This is not thread-safe. Is that intentional? If it isn't intended to be thread-safe, then what thread is it supposed to be on?

I suggest you just initialize the log module in the Init() of the service.

@@ +75,4 @@
>  nsSiteSecurityService::nsSiteSecurityService()
> +  : mHostTablesMutex("nsSiteSecurityService::mHostTablesMutex")
> +  , mUsePreloadList(true)
> +  , mWorkerThread(nullptr)

It isn't necessary to explicitly initialize mStateFile or mWorkerThread because they are nsCOMPtrs that default construct to nullptr.

@@ +114,2 @@
>  
> +  rv = ReadState();

nsSiteSecurityService will usually be initialized on the main thread, close to startup, right? That would make this main-thread IO at startup, which is double-bad. Is there a way to avoid that?

@@ +158,5 @@
> +    NS_ENSURE_SUCCESS(rv, rv);
> +    SSSLOG(("read state line '%s'", line.get()));
> +
> +    // The state file is a comma-separated list of fields per host, separated
> +    // by newlines. Each line consists of, in order:

Why invent a new format for storing HSTS state, when we could instead just store the actual Strict-Transport-Security header value and then parse that with your existing HSTS header parser?
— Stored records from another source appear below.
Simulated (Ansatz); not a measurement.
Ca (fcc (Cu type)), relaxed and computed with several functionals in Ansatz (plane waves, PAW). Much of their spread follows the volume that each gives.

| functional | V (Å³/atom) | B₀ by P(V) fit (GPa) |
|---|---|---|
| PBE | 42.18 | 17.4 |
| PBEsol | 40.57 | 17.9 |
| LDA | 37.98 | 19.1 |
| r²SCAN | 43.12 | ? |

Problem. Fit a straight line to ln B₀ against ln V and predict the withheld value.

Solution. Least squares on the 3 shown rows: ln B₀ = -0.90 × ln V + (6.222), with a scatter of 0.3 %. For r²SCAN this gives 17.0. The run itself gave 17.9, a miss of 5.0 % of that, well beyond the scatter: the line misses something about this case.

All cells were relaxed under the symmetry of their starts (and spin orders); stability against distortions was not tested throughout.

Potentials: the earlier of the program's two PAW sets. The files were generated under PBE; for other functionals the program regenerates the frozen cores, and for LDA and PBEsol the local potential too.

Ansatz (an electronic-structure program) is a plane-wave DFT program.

Also, I am having trouble seeing how this file format would be extended to add key pinning and cert override and the other kinds of information, in an unambiguous way. Could you comment on how the file format would be extended for key pinning?

@@ +234,5 @@
> +
> +  return NS_OK;
> +}
> +
> +void nsSSSStateWriteFinished(void *aUnused, nsresult aRv)

nit: don't use the nsXXX prefix for new code. Put it in the mozilla namespace instead, unprefixed.

@@ +296,5 @@
> +}
> +
> +// When AsyncWriteState is called, the lock on mHostTable must be held.
> +// This is because we synchronously marshall the data to be written and
> +// then fire off an event to our worker thread to actually do the writing.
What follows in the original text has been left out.